Islamic police in Nigeria's Kano launch immorality crackdown
A resident walks inside the premises of partially burnt police station in Sheka neighbourhood in northern Nigerian city of Kano on January 25, 2012. By Aminu Abubakar (AFP/File)
KANO (Nigeria) (AFP) - Police who enforce Islamic law in Nigeria's northern city of Kano have arrested 150 people in the last week, including for indecent dress, as part of a crackdown on immorality, a spokesman said Tuesday.
Some people in Nigeria's second city have been picked up for sporting hair styles inspired by prominent international football players, said Mohammed Yusuf Yola, spokesman for Kano's sharia police, or Hisbah.
Others were thrown in jail and fined for wearing their trousers too low on their waists, mimicking a style that became prominent in the 1990s, partly through the influence of some American hip hop artists.
The arrests have followed an order by Kano state Governor Rabiu Musa Kwankwaso to cleanse the city of immoral practices and the trend is set to continue in the weeks ahead, said Hisbah Director-General Abba Sufi.
The Hisbah is a state police force funded by state government and is not part of the federal police.

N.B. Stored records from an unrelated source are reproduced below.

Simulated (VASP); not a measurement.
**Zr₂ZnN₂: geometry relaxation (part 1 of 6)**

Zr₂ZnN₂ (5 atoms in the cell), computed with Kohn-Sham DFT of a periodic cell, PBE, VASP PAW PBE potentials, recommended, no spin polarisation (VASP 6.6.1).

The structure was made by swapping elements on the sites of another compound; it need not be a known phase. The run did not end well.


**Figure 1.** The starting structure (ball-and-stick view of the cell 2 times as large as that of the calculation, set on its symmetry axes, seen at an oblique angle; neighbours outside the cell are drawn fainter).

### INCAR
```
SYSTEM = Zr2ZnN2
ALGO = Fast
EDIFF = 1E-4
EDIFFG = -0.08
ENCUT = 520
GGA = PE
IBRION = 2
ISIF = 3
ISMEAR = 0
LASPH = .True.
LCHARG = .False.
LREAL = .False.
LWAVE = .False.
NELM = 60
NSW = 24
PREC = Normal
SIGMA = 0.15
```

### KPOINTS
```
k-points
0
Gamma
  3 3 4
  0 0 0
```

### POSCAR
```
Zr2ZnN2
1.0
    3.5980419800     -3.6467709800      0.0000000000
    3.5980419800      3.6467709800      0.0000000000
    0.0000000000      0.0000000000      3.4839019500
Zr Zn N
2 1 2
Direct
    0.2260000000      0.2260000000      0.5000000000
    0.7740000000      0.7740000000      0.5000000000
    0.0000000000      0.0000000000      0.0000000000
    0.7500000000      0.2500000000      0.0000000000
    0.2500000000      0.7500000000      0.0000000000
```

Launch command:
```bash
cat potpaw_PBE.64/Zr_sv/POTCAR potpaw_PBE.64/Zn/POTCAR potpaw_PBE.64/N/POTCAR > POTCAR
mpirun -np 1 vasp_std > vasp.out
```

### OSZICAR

"We have arrested 150 men and women in the past week, including prostitutes and their boyfriends, transvestites, alcoholics and those engaged in indecent dressing in contravention of the sharia legal code," Yola told AFP.
Religion has repeatedly been used as a political issue in Kano and the governor, seen as a moderate, has been accused by rivals of lacking commitment to sharia's guidelines.
Yola insisted the operation was launched to reverse disturbing trends in the city of some five million people and is targeting people of various faiths.
"Those arrested include Muslims and non-Muslims and we treat them equally because this is about morality," he said.
Kano, like the rest of northern Nigeria, is majority Muslim, but the city has a sizeable Christian minority.
Some of those arrested have been released after paying fines ranging from 10,000 naira ($63, 46 euros) to 15,000 naira, Yola said.
"Those who could not afford the fine are being kept in prison," he added, but he would not specify the number of people currently being held.
At the restoration of civilian rule in 1999, 12 northern states, including Kano, formally adopted sharia, but the Islamic legal system has been unevenly applied.
The Hisbah was formed in 2001, largely to enforce sharia, but the force has other duties, including some community development work and alternative dispute resolution.
The southern half of Nigeria, Africa's most populous country, is mostly Christian.